Mr Ryan added that the “chances of a downward surprise in tomorrow’s nonfarm payrolls release” had now increased.

Powell wrongfooted

Matt Brizman of Hargreaves Lansdown said Powell may have left it too late to cut rates, and sustained high borrowing costs are suddenly biting hard.

“There are now concerns that the soft-landing scenario priced in for most of the year could be a pipe dream, and the Federal Reserve might have missed its chance to prevent an economic slowdown by not acting on rates earlier in the week,” he said.

“US jobs are out today, and further weakness here will simply exacerbate the current sell-off. Bad news is back to being simply bad news.”

This is a reference to a loss of confidence in the Fed. For a time, investors would cheer good news, pushing up share prices, and they would cheer bad news too because it raised the chance of a rate cut from the Fed, also pushing up share prices.

But that attitude has shifted.

Jim Reid at Deutsche Bank notes that financial markets now expect the Fed to slash rates by 1.75pc over the next year, “which is the sort of pace that we’ve only seen in a recession in recent cycles”.

All of that suggests financiers think Mr Powell has made a serious mistake by refusing to cut this week.

With his customary calm demeanour, the chairman confidently set out the case for the Fed to start cutting rates in the coming months.

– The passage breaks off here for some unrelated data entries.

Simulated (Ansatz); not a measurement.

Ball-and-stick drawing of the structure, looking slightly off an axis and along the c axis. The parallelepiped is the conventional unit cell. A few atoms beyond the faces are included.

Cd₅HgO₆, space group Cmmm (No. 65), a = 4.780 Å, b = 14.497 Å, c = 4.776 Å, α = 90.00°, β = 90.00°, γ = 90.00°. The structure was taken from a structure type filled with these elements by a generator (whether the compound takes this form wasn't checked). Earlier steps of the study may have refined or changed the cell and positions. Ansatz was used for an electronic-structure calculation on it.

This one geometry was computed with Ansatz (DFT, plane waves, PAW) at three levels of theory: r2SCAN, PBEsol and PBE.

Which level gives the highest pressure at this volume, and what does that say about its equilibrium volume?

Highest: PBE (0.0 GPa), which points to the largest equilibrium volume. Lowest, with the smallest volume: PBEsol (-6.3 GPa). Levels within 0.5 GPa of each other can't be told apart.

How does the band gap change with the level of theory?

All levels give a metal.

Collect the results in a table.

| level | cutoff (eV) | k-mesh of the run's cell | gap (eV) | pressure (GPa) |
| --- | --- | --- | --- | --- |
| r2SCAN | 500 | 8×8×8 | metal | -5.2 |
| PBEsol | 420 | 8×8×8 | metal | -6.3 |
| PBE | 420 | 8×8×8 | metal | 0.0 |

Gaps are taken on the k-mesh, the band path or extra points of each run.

“As the labour market has cooled and inflation has declined, the risks to achieving our employment and inflation goals continue to move into better balance,” Mr Powell said.

“The economy is moving closer to the point at which it would be appropriate to reduce our policy rate.”

Yet that point may be approaching rather faster than he anticipated.

Analysts expect US jobs data on Friday to show the world’s biggest economy added 175,000 jobs in July, down from 206,000 the previous month.

Mr Reid at Deutsche said there had “undoubtedly been a slowdown” in the jobs market since last year, with the three-month average now at 177,000, which is the weakest since January 2021. Unemployment is expected to remain at 4.1pc. Any major downside surprises could trigger a fresh sell-off.

Tech tumbles

At the same time the tech titans which have driven so much of the stock market boom of recent years are faltering.

Corporate data on Thursday showed sales of iPhones dropped to their lowest level in three years, hitting Apple’s shares. Amazon was pummelled by investors as it revealed forecasts for slowing sales growth. And chip-maker Intel announced cost-cutting plans as it reported a quarterly loss.

The political backdrop is also worrying markets, according to Jonas Galtermann at Capital Economics.

Donald Trump and other Republicans’ dim view of social media “could become a major headwind for big-tech stocks”, he said, while America’s rivalry with China, and the vulnerability of the Taiwan-heavy supply chain for chips, is another hazard to markets.

“This risk could materialise under either a Trump or a Harris presidency, but is perhaps somewhat more likely under the former given his more combative stance on trade policy and ambivalence around maintaining the US’ military commitments in Asia,” said Mr Galtermann.

A series of props supporting stock have been knocked away. To the confidence-driven world of finance, the Fed no longer looks like a safe pair of hands.